‘Warp and Weft' on at Vernissage brings together works of 11 artists
Like exquisitely crafted art, ‘Warp and Weft'- the latest art exhibition at the Vernissage, G397, behind The Center Hotel in Panampilly Nagar- brings together works of 11 artists.
The show has been organised in association with Right Lines Art Gallery, Bangalore and will be on till December 25. Says, Bindu Nair, CEO, Vernissage, “Since inception in June 2010, we have had six shows. But the credit for this one, which features mostly established artists, rests entirely with two women Indira Bharadwaj and Raj Dutt of Right Lines. It's to their credit that the show is a veritable feast for the eye.”
The most celebrated of the artists on display is Padmashree Thota Tharani with two acrylics- the ‘Rooster' which is iconic, brilliant and powerful with the yellows, reds and mustard of the rooster standing in bold relief against the black and grey background and ‘Ganesha' with its compelling, deft strokes.
Bikash Poddar is the most prolific on show with eight works, all water colours on paper. While the bigger works are landscapes and abstracts which are restful, the four miniatures are reminiscent of scenes from village life. One untitled is especially gripping, with its portrayal of a village lane with the two figures walking along it. It is lazy, real and punchy.

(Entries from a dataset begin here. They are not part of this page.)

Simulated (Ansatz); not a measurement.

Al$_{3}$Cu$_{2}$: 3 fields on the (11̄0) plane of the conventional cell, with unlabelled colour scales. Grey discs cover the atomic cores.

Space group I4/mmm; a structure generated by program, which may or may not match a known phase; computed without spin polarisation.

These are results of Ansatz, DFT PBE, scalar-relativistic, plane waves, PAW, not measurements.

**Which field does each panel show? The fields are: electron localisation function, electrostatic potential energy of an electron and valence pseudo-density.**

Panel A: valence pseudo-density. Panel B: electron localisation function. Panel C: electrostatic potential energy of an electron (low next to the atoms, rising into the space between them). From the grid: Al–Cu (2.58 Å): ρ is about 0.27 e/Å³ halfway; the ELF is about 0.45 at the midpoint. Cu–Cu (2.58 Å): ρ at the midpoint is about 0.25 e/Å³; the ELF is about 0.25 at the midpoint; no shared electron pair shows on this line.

Nikhil Ranjan Pal has a diptych- displaying images of women, one quintessentially Indian in a sari, the other modern- as well as a dreamy, subtle creation titled ‘Woman.' ‘Kites,' a textured watercolour, which represents gambolling children with kites and the refreshing ‘Krishna,' which has elements set around a circle and gives multiple perspectives to the viewer, depending on the angle of view, are the works of Arpita Basu, a Kolkata-based artist.
Different from the others are the two creations of Sudhir Kumar Meher, as they are acrylic on silk and celebrate the beauty of colour and nature with motifs inspired from tribal Orissa.
Gwalior-based Mustak Khan Chowdhury's acrylics on canvas ‘Two Women' and ‘Two Ladies with a flower' pay tribute to women and romance, with bold colours and soft touches. The traditions of the Bengal School reigns in the works of Dewashish Das, who celebrate the rustic in ‘Friends' (an oil and acrylic on canvas) and the untitled acrylic. The attention to detail, the play of colours and the romanticising of work are stunning.
Paresh Hazra has two works on show- ‘Krishna,' with the embossed and three-dimensional effect and ‘Almighty 1' which melds the images of Krishna and Christ. The effect of his labour is innovative and rich, especially as he has used the old egg tempera technique.
Dipankar Ray's ‘Desire' an acrylic is refreshing and soothing with its pale, green tones while the ‘Boat' is a play of textures. ‘Twilight' and ‘Midsummer,' two abstracts of Surajit Chanda, are contrasting images-one light and cool, the other summery and in fiery shades.
The contemporary scenes illustrated in Sanjay Singh's ‘Celebration of Life' and an untitled work is thoughtful, balanced and remarkable.
“The show is about the coming together of different styles of paintings and artists,” points out Mody Thomas, curator and artist.
In that sense, ‘Warp and Weft' remains true to its essence and is an exhibit put together masterfully and flawlessly.